Gavin: Shortly after graduating, you started performing and creating works around the U.S. What made you immediately branch out across the country rather than focus closer to home, and what was it like for you starting out that way?
Amy: I wanted show work anywhere but Utah. I was seeking a critical audience of merit and straightforward, unbiased feedback. I wanted to get my feet wet so I jumped right in. I’m not one to pussyfoot around.
Gavin: What's the process like for you when creating anything that you do, from the first concept to the final product?

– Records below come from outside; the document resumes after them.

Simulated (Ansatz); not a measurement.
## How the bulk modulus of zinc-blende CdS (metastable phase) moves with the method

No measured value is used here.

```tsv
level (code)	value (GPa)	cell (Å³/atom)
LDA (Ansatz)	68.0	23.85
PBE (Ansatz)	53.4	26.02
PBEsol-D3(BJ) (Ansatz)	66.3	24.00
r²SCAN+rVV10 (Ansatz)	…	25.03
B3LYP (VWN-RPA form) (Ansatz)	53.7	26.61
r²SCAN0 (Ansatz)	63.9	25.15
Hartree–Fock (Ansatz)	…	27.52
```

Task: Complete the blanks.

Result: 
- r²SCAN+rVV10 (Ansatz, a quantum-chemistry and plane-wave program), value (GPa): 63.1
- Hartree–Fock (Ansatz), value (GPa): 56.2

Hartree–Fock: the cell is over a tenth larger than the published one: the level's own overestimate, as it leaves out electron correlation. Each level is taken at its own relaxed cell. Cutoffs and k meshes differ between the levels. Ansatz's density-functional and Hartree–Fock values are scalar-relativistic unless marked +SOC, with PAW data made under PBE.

Amy: I don’t have a formula. Every time I create something, I honestly feel like I’m starting from scratch – like I’m learning how to make things from the ground up each time. This feeling is exhilarating and daunting. I suppose that tension is what makes this art shtick so compelling for me -- the renewed aspect of discovery each time combined with the steady stream of hurdles to navigate keeps the process from becoming rote. I toy with my approach a lot from project to project. A piece can germinate in many ways – it can start with a message or a topic that I select or one that is chosen for me. The medium for my pieces can be determined from the get-go or it can come surprisingly late in the game. In a nutshell, creating for me is always a process of laying out all of the decisions to be made, assigning a hierarchy to those decisions, hunting down answers to questions, reassessing the hierarchy and then plugging in that information to compose a work. The intention of my works can favor process over the final product or vice-versa. It all depends on what I want to accomplish with a work, and I usually decide on this critical point pretty early on through some soul searching and conversations with my trusted inner circle. If that doesn’t work, my default strategy is to get drunk and have numerous epiphanies.
Gavin: When it's a performance, how much time do you spend on it before you consider what you've created to be finished and ready for viewing?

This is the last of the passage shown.